Underfoot was a mixture of hard pack, tarmac and grass, and there were plenty of co-competitors to overtake, be overtaken by, chat to, smile at etcetera, as we had some common ground on which to run.
There was a water station at the end of the belt of the 8, but I forwent it to run faster. It turns out all the people hanging around that area were also the finishing tunnel, but I didn’t twig that until I was finishing.
Up the chute and over the line, and there’s #racestrong to cheer me through.
That was, (according to Strava) a PB 5k time. So, I can’t have cycled hard enough?
Category Place: 35th (+2 places)
Category place, 35th. Overall place 158th.
Apart from losing 14 places in T1, I don’t think I raced too badly. I had some left for a sprint finish, and I could possibly have gone harder on the bike. I was pleased at how well I was able to pace the swim.
The facilities on offer were very convenient with lockers for valuables, plenty of toilets etc. Transition felt secure enough with a security wrist band that was cut off as soon as you took a bike out at the end.

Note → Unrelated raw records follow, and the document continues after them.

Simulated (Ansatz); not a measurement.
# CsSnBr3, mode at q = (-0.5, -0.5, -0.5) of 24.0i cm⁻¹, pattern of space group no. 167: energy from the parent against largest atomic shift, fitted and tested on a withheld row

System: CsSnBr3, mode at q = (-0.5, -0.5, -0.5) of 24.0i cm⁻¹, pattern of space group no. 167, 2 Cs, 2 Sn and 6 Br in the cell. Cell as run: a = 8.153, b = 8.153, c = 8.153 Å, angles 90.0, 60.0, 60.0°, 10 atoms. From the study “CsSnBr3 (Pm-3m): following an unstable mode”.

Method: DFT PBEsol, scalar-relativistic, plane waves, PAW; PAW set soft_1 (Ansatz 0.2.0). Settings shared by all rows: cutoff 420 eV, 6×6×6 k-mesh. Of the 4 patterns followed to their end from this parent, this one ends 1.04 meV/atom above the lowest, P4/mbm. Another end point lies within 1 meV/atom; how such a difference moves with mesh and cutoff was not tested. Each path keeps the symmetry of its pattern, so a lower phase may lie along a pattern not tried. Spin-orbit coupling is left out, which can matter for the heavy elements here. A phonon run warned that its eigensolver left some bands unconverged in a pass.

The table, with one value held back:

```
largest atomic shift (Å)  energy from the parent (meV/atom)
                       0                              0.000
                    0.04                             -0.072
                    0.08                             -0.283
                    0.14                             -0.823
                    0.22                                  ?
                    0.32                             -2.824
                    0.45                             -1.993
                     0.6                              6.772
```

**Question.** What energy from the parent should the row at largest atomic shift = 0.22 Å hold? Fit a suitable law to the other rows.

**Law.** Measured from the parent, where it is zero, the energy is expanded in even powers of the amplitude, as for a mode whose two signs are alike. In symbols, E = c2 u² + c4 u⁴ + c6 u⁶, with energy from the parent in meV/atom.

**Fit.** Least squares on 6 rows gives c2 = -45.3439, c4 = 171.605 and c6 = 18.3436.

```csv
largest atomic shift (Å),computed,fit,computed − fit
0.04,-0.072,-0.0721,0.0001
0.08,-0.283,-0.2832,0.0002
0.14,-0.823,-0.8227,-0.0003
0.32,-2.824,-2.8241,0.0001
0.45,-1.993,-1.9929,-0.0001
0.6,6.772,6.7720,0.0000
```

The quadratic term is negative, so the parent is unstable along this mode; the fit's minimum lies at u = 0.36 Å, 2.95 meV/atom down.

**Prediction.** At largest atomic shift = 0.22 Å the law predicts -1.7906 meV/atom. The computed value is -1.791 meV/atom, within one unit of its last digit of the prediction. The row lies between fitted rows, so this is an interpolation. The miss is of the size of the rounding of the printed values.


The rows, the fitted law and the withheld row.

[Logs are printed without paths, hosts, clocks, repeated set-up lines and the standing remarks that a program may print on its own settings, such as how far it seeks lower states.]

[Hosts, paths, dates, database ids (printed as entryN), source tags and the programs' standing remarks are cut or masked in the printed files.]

Transition was on grass, and there wasn’t any drama getting from the pool to T1 or from the bike to T2 – and the one bit that could have been traitorous had a nice man telling you to be careful.
It was fecking cold though. I was jealous of those who were pottering around in their dry-robes. I may have to buy myself one.
Nothing. Nada. Zip. SFA. No photos were taken. No medal was given (unless you paid through the nose for one). No free shit other than a lukewarm cup of tap water during the race. Not impressed.
I enjoyed the race, despite an early start where I didn’t know if I was going to get up, and I was not really prepared given the lead up.
I’ll probably try and do the one in August, just because it may be a bit warmer, and it’s local.
On the other hand I may not bother because it is an expensive race, there are local ones that are as good, if not better (I am biased towards Woking but it’s my yardstick).
So if I was concentrating on a sprint distance, it would be worthwhile as the field is strong, but I’m going long(er) this year, so it’s just a really expensive brick!